/ 4 April 1997

Unprecedented rush byRussians to pay

taxes

James Meek in Moscow

CONFUSION and chaos reigned across 11 time zones last week as hordes of Russians fought bureaucratic obstacles in a final attempt to throw off their reputation as a nation of tax-dodgers and settle their accounts with the revenue.

In a country where people commonly accuse the government of stealing their savings by hyperinflation and pyramid schemes, and not paying their salaries, it was a strange sight.

Tax officials, stunned by the queues of people volunteering to beat the April 1 deadline for filing tax returns, struggled to cope with the influx.

Among the model taxpayers cited by the authorities were the former Soviet first couple Mikhail and Raisa Gorbachev. Their representatives handed in returns worth 1- billion roubles ($172800).

The rush to tax offices was only partly due to good citizenship.

The government, desperate for income to pay its debts, has announced draconian penalties for tax evasion, including up to three years in prison.

A series of adverts has underlined the message, alternating pleas for help (pictures of suffering invalids) with threats (“The tax police have guns, and know how to use them”).

At tax office number 3 in central Moscow, where the corridors are crowded with tense “biznesmeni”, sceptical accountants and baffled middle-aged workers, staff said the number of conscientious taxpayers had gone up by half since last year.

All are rouble millionaires: the income tax threshold in Russia is 12-million roubles ($2080) a year.

“I don’t know if it’ll help anyone, but it just seemed like the right thing to do,” said Galina, an engineer waiting to hand in her tax form.

“Everyone was afraid of being fined,” muttered a woman sitting next to her.

“No, it wasn’t fear,” said Galina. “We talked about it at work and we decided it’d be a kind of investment – for the teachers, the kindergartens, the schools.

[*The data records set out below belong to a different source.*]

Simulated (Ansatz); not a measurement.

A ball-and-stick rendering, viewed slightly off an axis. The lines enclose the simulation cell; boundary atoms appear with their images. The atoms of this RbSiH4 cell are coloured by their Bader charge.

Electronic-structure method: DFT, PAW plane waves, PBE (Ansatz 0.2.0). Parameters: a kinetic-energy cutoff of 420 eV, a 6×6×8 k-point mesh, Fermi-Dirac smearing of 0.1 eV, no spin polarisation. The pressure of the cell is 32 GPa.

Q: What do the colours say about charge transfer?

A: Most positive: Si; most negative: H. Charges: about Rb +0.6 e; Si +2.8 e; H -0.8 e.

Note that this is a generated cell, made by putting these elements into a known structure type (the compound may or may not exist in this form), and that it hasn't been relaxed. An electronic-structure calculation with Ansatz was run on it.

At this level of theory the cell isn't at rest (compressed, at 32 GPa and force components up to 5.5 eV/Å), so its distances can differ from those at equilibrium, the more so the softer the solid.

“Of course we’re afraid they might spend it on the wrong things, but you have to do something.”

Vsevolod Nikolsky, an accountant, sat glumly in the corridor with a fat file of income declarations from the building company where he works.

He complained about the burden: 10 different taxes (including 35% income and profit tax, 40% payroll tax, and 20% VAT) and contributions to four social funds for each worker.

“You know, the Russian tax system is very stupid,” he said.

“There’s the white market and there’s the black market. Those firms who play in the black market don’t pay the government anything because the mafia controls everything. And the firms who do pay suffer from this fantastic weight of taxes.”

Asked why his company was not in the black market, Nikolsky grew uncertain, as if fearing a trap.

“We’re honest people. I don’t know. I’m not the boss.” He thought for a moment, and grew bolder. “We’re an ordinary building company. We don’t do anything illegal. So why should we hide our profits?”